Our Blog


Published: 27 January 2017
Area of Law: Employment

Should UK workers have a ‘right to disconnect’?

In an attempt to free workers from the ‘always on’ demands of the modern workplace, the French government has introduced a new law permitting them to turn off their smartphones and ignore work-related emails when they are not at work.

The ‘right to disconnect’  legislation, which took effect on 1st January 2017, affects businesses with 50 or more employees and aims to encourage workers to take proper breaks and promote better work-life balance.

The number of tribunal hearings in the UK where work-related stress is mentioned has increased significantly in recent years and employers are understandably concerned about the effects this could be having on workplace productivity.

The widespread use of smartphones and the ability to access work-related email accounts and shared drives remotely mean workers are enjoying less downtime. Many feel that they have to respond to out-of-hours customer requests.

Working Time Regulations – the ‘opt out’

The Working Time Regulations 1998 are intended to protect the health and safety of workers by making sure they take adequate rest. In France, the equivalent legislation specifies that the default working week should not last more than 35 hours. In the UK the maximum number of hours that can be worked in a week is 48. However, widespread use of an ‘opt out’ clause by UK employers means many employees can work for longer if they wish.

To discourage over-use of digital devices, some employers are taking steps to discourage employees from responding to work-related emails out-of-hours. For example, senior managers may be asked to avoid issuing instructions to staff after the end of the working day, or over the weekend.

A blanket ‘right to disconnect’ is unlikely
Placing a blanket ban preventing workers from accessing their inboxes or communicating with a client out-of-hours may not be practical or realistic.
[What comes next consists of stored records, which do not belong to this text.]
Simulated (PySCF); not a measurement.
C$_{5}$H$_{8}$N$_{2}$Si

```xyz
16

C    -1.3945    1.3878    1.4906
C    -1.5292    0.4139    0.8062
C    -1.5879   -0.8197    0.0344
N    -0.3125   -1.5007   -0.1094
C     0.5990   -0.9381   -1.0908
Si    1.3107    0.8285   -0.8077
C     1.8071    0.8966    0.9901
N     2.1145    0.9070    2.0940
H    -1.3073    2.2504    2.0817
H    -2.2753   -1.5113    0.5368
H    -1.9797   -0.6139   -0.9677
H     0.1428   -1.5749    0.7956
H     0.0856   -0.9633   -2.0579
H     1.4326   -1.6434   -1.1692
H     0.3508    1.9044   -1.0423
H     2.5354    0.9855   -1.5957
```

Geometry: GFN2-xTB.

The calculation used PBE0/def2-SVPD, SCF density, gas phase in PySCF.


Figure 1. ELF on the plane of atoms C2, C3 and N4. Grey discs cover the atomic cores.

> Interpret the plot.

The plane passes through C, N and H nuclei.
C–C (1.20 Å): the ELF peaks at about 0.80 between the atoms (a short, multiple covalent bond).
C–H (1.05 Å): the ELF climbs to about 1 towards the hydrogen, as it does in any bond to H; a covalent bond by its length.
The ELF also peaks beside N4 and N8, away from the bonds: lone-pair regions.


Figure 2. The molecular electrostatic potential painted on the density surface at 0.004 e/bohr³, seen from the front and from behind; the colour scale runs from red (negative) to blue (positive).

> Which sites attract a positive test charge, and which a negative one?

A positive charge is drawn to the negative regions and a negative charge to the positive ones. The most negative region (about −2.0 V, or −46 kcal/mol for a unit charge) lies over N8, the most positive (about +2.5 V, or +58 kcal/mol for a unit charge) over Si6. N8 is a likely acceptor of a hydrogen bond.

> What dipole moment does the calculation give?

However, some employers are introducing novel policies to encourage workers to take a proper break during their annual leave. German automotive company, Daimler, permits employees to set an out-of-office message on their email inbox when they go on holiday, which informs the sender that their message is being deleted and advises them to contact another member of the team. Other businesses prefer to apply restrictions preventing individual employees from accessing their inboxes remotely during holidays lasting two weeks or more, in order to encourage them to take a complete break. In such cases, a system is usually put in place allowing the employer to contact the employee in case of an emergency.

Encourage more rest and play for a happy workforce

Even though a blanket ‘right to disconnect’ is unlikely to be introduced for UK workers, employers should do what they can to look out for problems that can arise from excessive use of digital devices. They should encourage all workers to use their downtime for more rest and play, not more work.